In the former incident I was out jogging one night and ran into someone being attacked. I didn't feel I had any choice but to intervene, what else were my options, stand and watch or carry on jogging and pretend I hadn't seen anything? I'm glad to say neither occurred to me.

However with lesser anti-social behaviour I would have a choice and being a normally non-confrontational wuss I would choose to walk away.

I think Moos point is well made - like the "broken window" theory put in place by Mayor Guiliani in New York. Look after the small time crime and vandalism to prevent the area / society from degenerating further. Having solved (?) the smaller problems areas / society starts to move in a more positive direction.

Marmora Man - Isn't that confusing the actions of the state with the actions of an individual citizen? The people doing the confronting in New York were armed police officers, of which it should be pointed out there are substantially more in New York than London per head of pop (armed or unarmed).
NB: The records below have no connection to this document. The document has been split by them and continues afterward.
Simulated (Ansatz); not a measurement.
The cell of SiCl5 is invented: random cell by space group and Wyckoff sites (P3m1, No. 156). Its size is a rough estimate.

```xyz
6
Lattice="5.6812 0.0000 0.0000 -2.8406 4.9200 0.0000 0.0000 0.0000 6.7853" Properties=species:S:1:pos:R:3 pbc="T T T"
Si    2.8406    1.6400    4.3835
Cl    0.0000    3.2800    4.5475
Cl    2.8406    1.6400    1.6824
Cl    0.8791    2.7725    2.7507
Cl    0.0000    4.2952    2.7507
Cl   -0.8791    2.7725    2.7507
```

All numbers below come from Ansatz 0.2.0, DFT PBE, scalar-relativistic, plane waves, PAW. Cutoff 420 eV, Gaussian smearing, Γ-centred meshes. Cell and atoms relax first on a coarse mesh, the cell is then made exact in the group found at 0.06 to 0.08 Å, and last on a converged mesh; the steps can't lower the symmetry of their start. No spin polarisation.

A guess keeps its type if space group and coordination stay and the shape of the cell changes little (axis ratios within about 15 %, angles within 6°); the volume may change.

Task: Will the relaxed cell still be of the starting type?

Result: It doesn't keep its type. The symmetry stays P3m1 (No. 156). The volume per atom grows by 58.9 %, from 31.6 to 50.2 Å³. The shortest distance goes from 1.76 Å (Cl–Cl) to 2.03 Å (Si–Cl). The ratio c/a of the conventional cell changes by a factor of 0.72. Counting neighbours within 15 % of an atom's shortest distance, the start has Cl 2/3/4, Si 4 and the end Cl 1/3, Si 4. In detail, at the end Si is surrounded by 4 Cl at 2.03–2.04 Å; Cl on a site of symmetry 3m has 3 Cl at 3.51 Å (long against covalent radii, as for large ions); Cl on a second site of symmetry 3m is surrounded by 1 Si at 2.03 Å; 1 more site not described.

At risk now of going off topic but I remember reading at the time that Guiliani's policies were often misrepresented. The reality was that at the same time as the police moving into a neighbourhood and instigating zero tolerance, all the state agencies that affected that neighbourhood, housing, social services, parks and environment the lot, also moved in. Much more akin to massive state intervention than republican Guiliani would ever like to admit. The mayor or local authorities over here just don't have the same level of power

Generally people are cowards. Mrs Paragon comes home often talking of people who have been rude, barged her out the way, cut-her up, pushed her out of the way on the tube etc etc. This kind of things never happens to me, by she is 5"1


Hard to give a definitive answer as there is so many more factors involved.

SteveT Wrote:

-------------------------------------------------------

> When a guy in new york stood up for himself and

> shot the 4 man gang on a train who were

> threatening him with a sharpened screwdriver, the

> muggings dropped by 14% the following year.

>

>

>

> Hooray and many happy returns, say I.


exactamondo - where's Charlie Bronson when we need him!

Usually you don't have to stand up to people they take a glance at you and determine whether they can take you, or they leave you well alone.

If you stand up in that kind of situation you get at best a beating, or possibly killed.


I was some years ago close to being attacked by someone who had a record of violence, when he came at me I was carrying a paring knife (I worked in a kitchen) which he had not noticed, and then I calmly said 'I've got a knife' and held it out. He backed off and I went on my way but had he come within reach I would have used whatever was at my disposal.

I was not going to take a beating if there was any other way out, if it meant gutting him like a rabbit I was certainly up for it.


Recently I challenged a guy who walked past me and the rest of the queue and went straight to the self check out tills, I said to him 'hay man' and he ignored me, I stayed where I was at the head of the queue and said 'HAY MAN' rather more loudly so that the supermarket went quiet and everything stopped........he then took a sly look to the left to see if it should be taken seriously, saw me, and went scarlet and then I said 'there's a queue' not as loudly, he quickly grabbed his goods and disappeared to a check out I guess. Had I been female or frail he would have ignored me, but I am not and it was my go.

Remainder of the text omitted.